Hide your kids, hide your bikes: bike theft an epidemic in San Francisco

Using environmentally-friendly transportation is becoming a widely-accepted trend, but what happens if being green leads to losing up to thousands of dollars of property?

SFSU Bike Barn

A student rides his bike into the SF State Bike Barn located behind the GYM on Aug. 26, 2011 Photo by Nelson Estrada.

In 2010, San Francisco was deemed the fourth worst city in the country for bicycle theft by the bicycle lock company Kryptonite. In the past month alone, there were 29 bicycle thefts on campus alone, and many more city-wide.

“Bicycle theft is becoming an epidemic in San Francisco,” said Mission Station Police Inspector Steven Pomatto. “Right now I have 40 cases on my desk of stolen bicycles worth over $1,000.”
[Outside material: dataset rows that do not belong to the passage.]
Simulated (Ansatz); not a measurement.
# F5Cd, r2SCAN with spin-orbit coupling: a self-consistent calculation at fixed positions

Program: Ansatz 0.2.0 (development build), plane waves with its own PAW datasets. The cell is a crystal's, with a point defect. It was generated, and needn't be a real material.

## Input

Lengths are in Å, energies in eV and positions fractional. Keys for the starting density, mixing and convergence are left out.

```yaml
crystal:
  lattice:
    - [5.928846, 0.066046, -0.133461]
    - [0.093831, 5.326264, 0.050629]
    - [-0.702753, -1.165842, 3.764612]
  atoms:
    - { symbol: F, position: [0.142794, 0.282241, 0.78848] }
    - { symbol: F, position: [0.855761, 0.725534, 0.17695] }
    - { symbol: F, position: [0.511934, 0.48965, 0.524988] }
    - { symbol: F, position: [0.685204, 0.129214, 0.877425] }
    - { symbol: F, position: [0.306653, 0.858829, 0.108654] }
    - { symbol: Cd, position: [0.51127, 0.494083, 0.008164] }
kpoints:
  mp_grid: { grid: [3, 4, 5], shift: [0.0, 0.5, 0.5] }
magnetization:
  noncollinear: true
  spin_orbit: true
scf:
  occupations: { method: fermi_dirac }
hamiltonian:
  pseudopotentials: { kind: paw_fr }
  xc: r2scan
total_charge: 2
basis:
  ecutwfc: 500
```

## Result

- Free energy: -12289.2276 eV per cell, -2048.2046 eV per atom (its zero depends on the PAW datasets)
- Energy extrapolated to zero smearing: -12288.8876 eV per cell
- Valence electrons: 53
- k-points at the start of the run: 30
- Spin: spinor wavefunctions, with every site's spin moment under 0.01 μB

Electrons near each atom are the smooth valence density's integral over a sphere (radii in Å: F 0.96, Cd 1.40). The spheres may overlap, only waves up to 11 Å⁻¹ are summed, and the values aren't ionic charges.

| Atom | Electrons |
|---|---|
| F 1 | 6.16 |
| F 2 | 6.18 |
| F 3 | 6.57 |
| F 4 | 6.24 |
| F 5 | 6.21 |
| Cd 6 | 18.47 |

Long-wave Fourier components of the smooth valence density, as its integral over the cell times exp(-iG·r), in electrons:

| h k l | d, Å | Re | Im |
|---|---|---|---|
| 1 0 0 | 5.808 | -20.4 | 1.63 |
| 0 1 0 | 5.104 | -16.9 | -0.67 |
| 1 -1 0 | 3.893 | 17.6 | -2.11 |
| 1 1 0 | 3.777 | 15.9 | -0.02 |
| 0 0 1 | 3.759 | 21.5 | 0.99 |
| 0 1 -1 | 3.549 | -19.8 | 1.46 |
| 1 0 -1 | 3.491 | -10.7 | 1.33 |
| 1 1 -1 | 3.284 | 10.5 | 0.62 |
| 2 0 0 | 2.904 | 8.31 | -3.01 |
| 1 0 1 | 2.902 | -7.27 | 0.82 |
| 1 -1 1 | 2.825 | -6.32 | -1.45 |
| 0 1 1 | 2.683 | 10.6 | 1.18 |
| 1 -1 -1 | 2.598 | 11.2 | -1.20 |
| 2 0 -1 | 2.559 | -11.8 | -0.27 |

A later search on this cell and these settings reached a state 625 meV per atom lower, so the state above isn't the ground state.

The bicycle theft trend has had a large effect on students and other members of the SF State campus.

“I’ve had two bikes stolen,” said SF State Humanities Professor Sean Connelly. “I came into school for just a second. I was gone 20 minutes and it was gone. I was not using a U-Lock, just a regular chain lock.”

Though the benefits of riding a bicycle are numerous, Pomatto said riders must educate themselves about the risks of unsafe storage.

Out in the city, Pomatto described bicycle theft from garages and apartment lobbies as “very common” and urged bicycle owners to make sure no one is loitering close by when leaving home.

“Someone who’s a dirty bike thief will watch the garage until it opens and see if there are any bikes in it, then stand next to the door and kick it open as soon as you leave,” Pomatto said. “If you live in an apartment, let your garage door shut completely before you pull away.”

He also cautioned against locking a bicycle to a stop sign or tree because thieves will cut them down regardless.

“Criminals are opportunistic and will strike whenever the opportunity arises,” said San Francisco Police Officer Albie Esparza. “(Bicycle theft) occurs frequently and we ask that bicycle owners take precautions to make sure it doesn’t happen.”

Esparza urges bicyclists to pay attention to how they lock up.

“A lot of times (people will) lock up the frame and their wheels will get stolen,” Esparza said. “We recommend a chain that goes around the wheel.”

With so many locks available for bicycle owners, it can be difficult to know which are most effective.

“I always tell (customers), ‘If you love your bike, get a U-Lock’,” said Tommy Nguyen, an avid bicyclist and employee at Mike’s Bikes in SoMa. “Riders should also register their bikes online when they buy a lock, because U-Lock and On Guard will refund you some of the money for your bike if it gets stolen.”

University Police Deputy Reginald Parson said that he recommends students on campus to lock their bicycles in the Bike Barn, which has room for 350 bicycles and is located behind the gym. He also suggests that students read the informational pamphlets available online and in the police office next to the library Annex.

Parson also said that bicycles are most frequently stolen from Hensill and Thornton halls, usually on Tuesday and Wednesday mornings.

If your bicycle does get stolen, Esparza recommends having its serial numbers available when filing a report.

“Otherwise we won’t be able to pair up an owner with the report,” Esparza said. “It will make it challenging to find out who it belongs to.”

Though bicycle theft is common, Tim Blumenthal, president of the bicycle advocacy group Bikes Belong, urges San Franciscans to keep biking despite the risk.

“San Francisco leaders have recognized that when people ride bikes, great things happen,” Blumenthal said.